Ghost of Tsushima: The Shrine That Watches You Back

Ghost of Tsushima contains 49 Inari shrines hidden across Tsushima Island. Reaching each one requires following a fox to a fox shrine, a mechanic borrowed from Shinto tradition where foxes are messengers of Inari, the kami of foxes and fertility.

What most players miss: if you sit at the shrine after praying and wait without moving for approximately 90 seconds, the ambient fox that led you there returns and sits beside Jin. The two remain there together, the game generating no notification, no reward, no prompt to continue.

Sucker Punch built this moment knowing most players would move on immediately. It is a reward exclusively for players who treat the game world as a place rather than a checklist.

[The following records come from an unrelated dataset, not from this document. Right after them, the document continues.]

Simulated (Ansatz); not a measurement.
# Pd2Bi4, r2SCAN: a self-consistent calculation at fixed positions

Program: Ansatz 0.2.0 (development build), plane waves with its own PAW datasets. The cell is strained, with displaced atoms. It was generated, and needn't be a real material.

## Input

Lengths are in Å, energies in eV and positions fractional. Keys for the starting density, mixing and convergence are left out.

The foxes in Ghost of Tsushima are coded with distinct pathfinding behaviours that simulate curiosity. They will detour around obstacles, pause to sniff landmarks, and occasionally stop and look back to confirm Jin is following. This level of behavioural detail was built for a companion mechanic that gives no gameplay benefit and appears in no tutorial.

2 thoughts on “Ghost of Tsushima: The Shrine That Watches You Back”

  1. The attention to detail the developers put into this is insane. Most players will never see it but it makes the world feel so much richer.